New Delhi: Twenty-one years after the fall of the East Bloc, Karl Marx is becoming relevant to students of politics, economics and modern history across the world who want to understand capitalism, says noted Pakistan born novelist, historian and political activist Tariq Ali.

"Marxism is one of the things people are reading now. I know of universities in the US where the students have formed Marxist Study Circles to understand capitalism," Ali, who is based in London, told reporters here.

Marx is "bestseller in Europe again because young people are talking about him", said Ali, 68, who was in India to release a short biography of progressive Pakistani poet Faiz Ahmad Faiz.
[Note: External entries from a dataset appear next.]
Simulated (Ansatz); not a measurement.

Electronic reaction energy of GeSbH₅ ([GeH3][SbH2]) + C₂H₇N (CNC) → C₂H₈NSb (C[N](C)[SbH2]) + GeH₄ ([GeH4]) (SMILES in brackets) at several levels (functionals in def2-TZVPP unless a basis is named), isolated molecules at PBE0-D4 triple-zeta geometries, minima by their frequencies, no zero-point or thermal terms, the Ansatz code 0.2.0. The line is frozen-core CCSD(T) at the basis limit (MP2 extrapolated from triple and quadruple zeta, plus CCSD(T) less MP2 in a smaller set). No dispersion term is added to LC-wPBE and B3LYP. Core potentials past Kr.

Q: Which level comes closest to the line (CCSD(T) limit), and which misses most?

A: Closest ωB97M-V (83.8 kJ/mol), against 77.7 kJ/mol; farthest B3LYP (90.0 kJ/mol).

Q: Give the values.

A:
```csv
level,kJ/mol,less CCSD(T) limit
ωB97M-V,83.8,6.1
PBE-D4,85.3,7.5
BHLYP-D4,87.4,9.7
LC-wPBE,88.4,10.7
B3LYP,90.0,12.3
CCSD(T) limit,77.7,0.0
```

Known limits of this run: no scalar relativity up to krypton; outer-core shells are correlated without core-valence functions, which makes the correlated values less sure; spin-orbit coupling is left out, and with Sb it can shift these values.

According to him, Marxism in the genre in which it existed in Russia and China has gone.

"...And that is a not a bad thing… It did not actually educate the party members and allow them to think critically so that it could create a social layer that could think, which Marx was all about. That was a foolish way of developing a political organisation.

"The character in Greek mythology that Marx really loved was Prometheus who was expelled from heaven... Yet Prometheus gave the earthlings the gift of fire. If they misused it (the ideology), it was not Marx`s fault," Ali said.

Explaining the conflicting relationship between religion and politics, he said "it has been a time-honoured historical tradition all over the world for political parties to use religion to push their agendas... and all of it is authoritarian agenda.

"When they do it in Islam, it angers me because the history of Islam in many parts of the world is the history of dissent from within. The rise of religion is a modern phenomenon," he said.

Considered one of the best orators in the world of contemporary socialist intellectuals, Ali laces his observations with caustic wit.

"The new president of Pakistan (Asif Ali Zardari) is not a religious man... it is one of the positive things about him. His religion is money and other people`s money.

"Why he went to Ajmer, I was surprised... but it will come out. Everything in Pakistan is exposed, the country has changed," he laughed.

He added that the residents of Lahore were praying to Allah "to grant US their avatar of Zardari".

The son of journalist Mazhar Ali Khan and activist Tahira Mazhar Ali Khan, Tariq is is an authority on Islamic military history and the Left movements all over the world.

He has authored 17 books including "Protocols of the Elders of Sodom and Other Essays", "The Obama Syndrome", "The Duel: Pakistan on the Flight Path of American Power" and "Islam Quintet" (a five-part fictional history of ancient Islamic civilisations) and hundreds of articles espousing his views of a "free, thinking and just social structure".

Ali is often dubbed the "alleged inspiration" for the Rolling Stones 1968 track "Street Fighting Man"; an interview John Lennon gave to Ali inspired the iconic singer to later write "Power to the People".

The Left intellectual does not like coming to India.

"The last time I came was in 2006. I was mostly in Kolkata (and a bit in Delhi). Getting a visa is a struggle. I had to wait for three months for a visa to India.

"It is what we suffer from the bureaucracy. It is not as easy any more as it was in the 1970s and 1980s.

"I hope this tension which began after 9/11 does not punish common people travelling in the subcontinent. You cannot learn unless you travel..." he rued.

Ali said he was writing a new book. "It is about the American empire and how long it will last," he said. He expects to complete it in a year.